There are more than 1,000 episodes of the wildly popular Japanese anime series One Piece. I, however, have never seen a single one. Sure, over the years I’ve seen glimpses of the show’s lead character, a pirate boy named Monkey D. Luffy, in his iconic straw hat. But it never struck me to peer further, to take the plunge and figure out exactly what this show was all about. After all, watching 1,000 episodes and counting is incomprehensibly daunting. It’s far easier to say, “Look at that guy in his funny little hat!” and be on your merry way.
But like all immensely popular international media, it was only a matter of time before it was Americanized and spat out into a live-action remake on some streaming service. This time around, that streamer would be Netflix, which is home to the highly anticipated eight-episode first season of One Piece, premiering Aug. 31. Given the platform’s abysmal history with live-action anime adaptations—not to mention the massive fanbase and lore that One Piece has generated so far over its 24-year run—it would be easy to brush off Netflix’s take as a low-quality imitation, one that’s as money-hungry as its bands of vicious pirates.

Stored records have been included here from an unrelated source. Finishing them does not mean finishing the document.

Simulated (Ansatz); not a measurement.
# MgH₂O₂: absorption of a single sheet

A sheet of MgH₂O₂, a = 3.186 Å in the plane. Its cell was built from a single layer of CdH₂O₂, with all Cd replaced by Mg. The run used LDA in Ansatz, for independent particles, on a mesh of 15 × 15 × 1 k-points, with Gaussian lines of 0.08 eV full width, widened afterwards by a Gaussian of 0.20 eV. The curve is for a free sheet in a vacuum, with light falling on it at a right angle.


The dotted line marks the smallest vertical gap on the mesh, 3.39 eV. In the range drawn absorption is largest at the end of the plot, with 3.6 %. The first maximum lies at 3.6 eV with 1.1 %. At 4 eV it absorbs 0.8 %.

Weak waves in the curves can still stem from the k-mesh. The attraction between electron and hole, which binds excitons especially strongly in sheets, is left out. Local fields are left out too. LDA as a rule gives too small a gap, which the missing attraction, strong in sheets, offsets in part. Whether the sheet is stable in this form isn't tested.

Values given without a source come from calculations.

It turns out that judging Netflix’s One Piece based on its past mistakes would be as much of a mistake as judging a pirate based on the title of his chosen occupation (something Luffy himself often suggests in the show). The series is a sprawling, elegant work, one that carefully crafts its world and characters so as to ease newcomers into the One Piece lore, while never losing the spirit of its original anime artform. Each episode is packed—sometimes too fully—with adventure and an invigorating amount of relatively graphic violence and horror. Though its writing sometimes struggles to find a steady middle ground between the tweenage and adult demographics it’s trying to appeal to, One Piece consistently surprises thanks to its massive scope that suggests there’s danger around every corner.
With so much content to mine for a first season that is only eight episodes long, it’s a shock that One Piece is able to get right into the action without mucking around too much in needless exposition. Character backstories arrive when necessary and don’t overstay their welcome, often interspersed with action sequences to heighten the tension and emotional pathos— although to varying success when it comes to the latter. We’re introduced to Monkey D. Luffy (Iñaki Godoy), a fearless young seafarer who set out to become a pirate after a childhood spent around their kind. Luffy’s youth was spent overhearing whispers about the One Piece, a legendary treasure hidden by Pirate King Gol D. Roger, and Luffy has vowed to be the one to find it.
There’s just one problem…alright, hundreds of problems: the pirates who are also going after the One Piece and will stop at nothing to get it. But it’s not only pirates, either. The world’s naval officers, the Marines (who seem to function like an all-encompassing military force in this universe), are keen on finding it too, so as to apprehend and imprison the most nefarious of swashbucklers who get near it. Throw in some brutal bounty hunters looking to make a cool million off a pirate’s severed head, and Luffy’s got his work cut out for him.
Remarkably, One Piece never makes any of this feel very confusing at all. The series has some of the best fantasy world-building that I’ve seen in some time. Too many adaptations with such an ambitious storytelling rely on their viewers having some sort of prior knowledge of its source material, but One Piece gently guides viewers by the hand, without making them feel like they’re on the kiddie rides. Godoy’s earnest performance as Luffy helps quite a bit on that front, with the actor filling the frame with his brimming, anime-like smile and tangible zest for adventure. With Godoy’s effervescence—which, make no mistake, is gloriously hammy to its core—steering the ship, One Piece rides the waves of its sometimes shaky writing, instead of capsizing.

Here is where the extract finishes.